This Week in Armenian History

Birth of Onnig Avedissian (November 21, 1898)

Onnig Avedissian was born in Brusa (nowadays Bursa) on November 21, 1898. At the age of two, he moved to Constantinople with his family, where he acquired his primary and secondary education (19041915). During the summers of 1920-1921, he was tutored by painter Serovpé Kurkjian (1872-1924), who enhanced his inclination for art.  

With the support of his parents, Avedissian decided to study art in Europe. In 1921 he was enrolled as a student in the School of Graphic Arts of Vienna, where he studied until his graduation as an expert in etching in 1925. He married in 1922 and had a son. He participated in the annual salon of the Viennese Association of Artists in 1923 for the first time. He studied painting at the Academy of Fine Arts in Rome (1925-1927). 

In 1927 he moved to Aleppo, and two years later he settled in Cairo. He made a name in artistic circles of Cairo and Alexandria as an etcher, and then he began his career as a sculptor. He taught at the Nubarian and Berberian schools in 1929-1934, and then in 1936-1941 at the Melkonian Educational Institute in Nicosia (Cyprus). He remarried in 1938. After Cyprus he traveled to Jerusalem, where he spent almost two years studying the collection of ancient Armenian manuscripts in the Armenian convent of St. James.  This project was crucial for his artistic career, because he was able to invent a personal style of painting, which was a successful amalgamation of Byzantine-Armenian and Italian Renaissance stylistic variations.  

During his lifetime, he had three private exhibitions in Cairo (1932 and 1943) and Alexandria (1934). He also participated in several group exhibitions including the salons of Cairo and Alexandria, also group exhibitions in Rome (1927), Los Angeles (1931, 1933 and 1934), Bucharest (1931), Cairo (1945 and 1958) and Alexandria (1953). He also participated in the First Biennale of Alexandria in 1955. 
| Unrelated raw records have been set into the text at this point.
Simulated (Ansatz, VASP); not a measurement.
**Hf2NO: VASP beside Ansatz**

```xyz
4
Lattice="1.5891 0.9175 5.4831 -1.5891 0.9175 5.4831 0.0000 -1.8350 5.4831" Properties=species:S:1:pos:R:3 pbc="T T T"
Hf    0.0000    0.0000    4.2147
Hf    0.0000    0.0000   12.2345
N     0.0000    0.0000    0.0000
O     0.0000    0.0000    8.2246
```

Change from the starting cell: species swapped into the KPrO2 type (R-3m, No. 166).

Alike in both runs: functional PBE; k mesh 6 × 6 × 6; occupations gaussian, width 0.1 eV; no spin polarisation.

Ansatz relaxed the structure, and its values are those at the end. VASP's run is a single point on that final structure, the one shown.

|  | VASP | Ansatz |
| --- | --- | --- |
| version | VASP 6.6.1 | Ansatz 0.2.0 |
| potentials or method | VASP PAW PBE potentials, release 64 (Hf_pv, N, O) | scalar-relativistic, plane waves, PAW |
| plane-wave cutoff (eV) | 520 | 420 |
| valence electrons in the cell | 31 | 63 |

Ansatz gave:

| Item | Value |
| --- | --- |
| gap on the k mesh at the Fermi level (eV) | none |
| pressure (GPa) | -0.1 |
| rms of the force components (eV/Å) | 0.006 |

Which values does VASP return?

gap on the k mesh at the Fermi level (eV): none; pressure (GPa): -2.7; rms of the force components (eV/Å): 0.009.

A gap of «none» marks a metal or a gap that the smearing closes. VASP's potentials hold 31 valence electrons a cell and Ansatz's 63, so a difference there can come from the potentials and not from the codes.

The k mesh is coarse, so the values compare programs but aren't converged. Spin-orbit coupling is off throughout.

In 1965-1967 he created the paintings of the St. Nshan Armenian Cathedral of Beirut.  

He worked on the renewal of Armenian typefaces and published Essay of Improvement and Modernization of Armenian Printing Letters (1946, in Armenian). He also published a comprehensive study in French, Peintres et sculpteurs arméniens (Armenian Painters and Sculptors), in 1959. 

Onnig Avedissian passed away in Cairo on November 23, 1974.